What is the difference between strcmp() and strcoll()?
For some reason in all unicode locales I tested, on several different versions of glibc, strcoll() returns zero for any two hiraganas. This breaks sort, uniq, and everything that interacts with orders of strings in some way.
$ echo -e -n 'い\nろ\nは\nに\nほ\nへ\nと\n' | sort | uniq
い
which is simply broken beyond repair. People from different places of world might have different ideas on whether 'い' should be placed before or after 'ろ', but nobody sane would consider them the same.

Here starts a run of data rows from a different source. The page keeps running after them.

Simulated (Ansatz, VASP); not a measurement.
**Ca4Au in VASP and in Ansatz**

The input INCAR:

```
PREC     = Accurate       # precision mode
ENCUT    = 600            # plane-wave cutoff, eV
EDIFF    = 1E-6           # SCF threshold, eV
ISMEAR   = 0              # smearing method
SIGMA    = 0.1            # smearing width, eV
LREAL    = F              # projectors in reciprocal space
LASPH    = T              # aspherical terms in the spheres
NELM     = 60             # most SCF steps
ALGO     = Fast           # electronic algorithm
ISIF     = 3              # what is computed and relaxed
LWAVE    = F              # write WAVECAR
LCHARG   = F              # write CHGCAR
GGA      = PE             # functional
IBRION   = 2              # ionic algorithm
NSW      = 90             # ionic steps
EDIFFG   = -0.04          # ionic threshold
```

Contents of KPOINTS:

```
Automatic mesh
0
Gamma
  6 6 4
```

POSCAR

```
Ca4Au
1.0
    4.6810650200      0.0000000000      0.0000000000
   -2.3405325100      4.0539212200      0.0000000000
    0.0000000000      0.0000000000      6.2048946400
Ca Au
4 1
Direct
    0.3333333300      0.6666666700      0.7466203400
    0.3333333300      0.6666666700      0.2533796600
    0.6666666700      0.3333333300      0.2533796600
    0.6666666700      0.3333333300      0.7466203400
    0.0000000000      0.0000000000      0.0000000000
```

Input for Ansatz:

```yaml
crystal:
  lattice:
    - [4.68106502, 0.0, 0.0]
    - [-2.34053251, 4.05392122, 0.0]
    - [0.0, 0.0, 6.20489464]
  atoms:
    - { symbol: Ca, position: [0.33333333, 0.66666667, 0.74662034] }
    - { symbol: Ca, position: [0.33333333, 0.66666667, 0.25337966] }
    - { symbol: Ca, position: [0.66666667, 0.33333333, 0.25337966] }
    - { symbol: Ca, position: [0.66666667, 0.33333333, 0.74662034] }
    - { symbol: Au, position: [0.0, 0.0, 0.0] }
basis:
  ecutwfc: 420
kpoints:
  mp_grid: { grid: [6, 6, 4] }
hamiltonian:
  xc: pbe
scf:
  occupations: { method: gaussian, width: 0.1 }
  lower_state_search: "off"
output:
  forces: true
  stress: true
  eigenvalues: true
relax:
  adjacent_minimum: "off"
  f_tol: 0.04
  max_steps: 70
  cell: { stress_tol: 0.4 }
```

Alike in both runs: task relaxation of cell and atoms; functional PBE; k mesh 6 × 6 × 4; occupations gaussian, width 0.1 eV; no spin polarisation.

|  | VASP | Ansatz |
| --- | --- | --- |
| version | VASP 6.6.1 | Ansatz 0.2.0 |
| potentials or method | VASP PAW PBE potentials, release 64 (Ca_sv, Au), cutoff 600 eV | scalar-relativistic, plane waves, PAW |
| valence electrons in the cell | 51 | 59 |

And no, setting your locale to the Japanese one does not matter:
$ LC_ALL=ja_JP.utf8 LANG=ja_JP.utf8 LC_COLLATE=ja_JP.utf8 echo -e -n 'い\nろ\nは\nに\nほ\nへ\nと\n' | sort | uniq
い
There was discussion in some official mailing list, but guess what, it was in 2002 and it was never fixed because people don't care: https://www.mail-archive.com/[email protected]/msg02658.html
That bug happened to us in some day and in the end our only way out was to set the collate locale to "C" and rely on the nice properties of utf-8 encoding. That's a horrible experience, since one shouldn't really work under "C" locale when processing all-Japanese data.
So for your sanity's sake, do NOT directly use strcoll. A safer variant might be:
int safe_strcoll(const char *a, const char *b)
{
int ret = strcoll(a, b);
if (ret != 0) return ret;
return strcmp(a, b);
}
just in case strcoll() decides to screw you...
EDIT: I just repeated the experiment out of curiosity, and my current system (with glibc 2.29) works without problems now. Locale doesn't matter either.
strcmp()
takes the bytes of the string one by one and compare them as is whatever the bytes are.
strcoll()
takes the bytes, transform them using the locale, then compares the result. The transformation re-orders depending on the language. In French, accentuated letters come after the non-accentuated ones. So é is after e. However, é is before f. strcoll()
gets it right. strcmp()
not so well.
However, in many cases strcmp()
is enough because you don't need to show the result ordered in the language (locale) in use. For example, if you just need to quickly access a large number of data indexed by a string you'd use a map indexed by that string. It probably is totally useless to sort those using strcoll()
which is generally very slow (in comparison to strcmp()
at least.)
For details about characters you may also want to check out the Unicode website.
In regard to the locale, it's the language. By default it is set to "C" (more or less, no locale). Once you select a location the locale is set accordingly. You can also set the LC_LOCALE environment variable. There are actually many such variables. But in general you use predefined functions that automatically take those variables in account and do the right thing for you. (i.e. format dates / time, format numbers / measures, compute upper / lower case, etc.)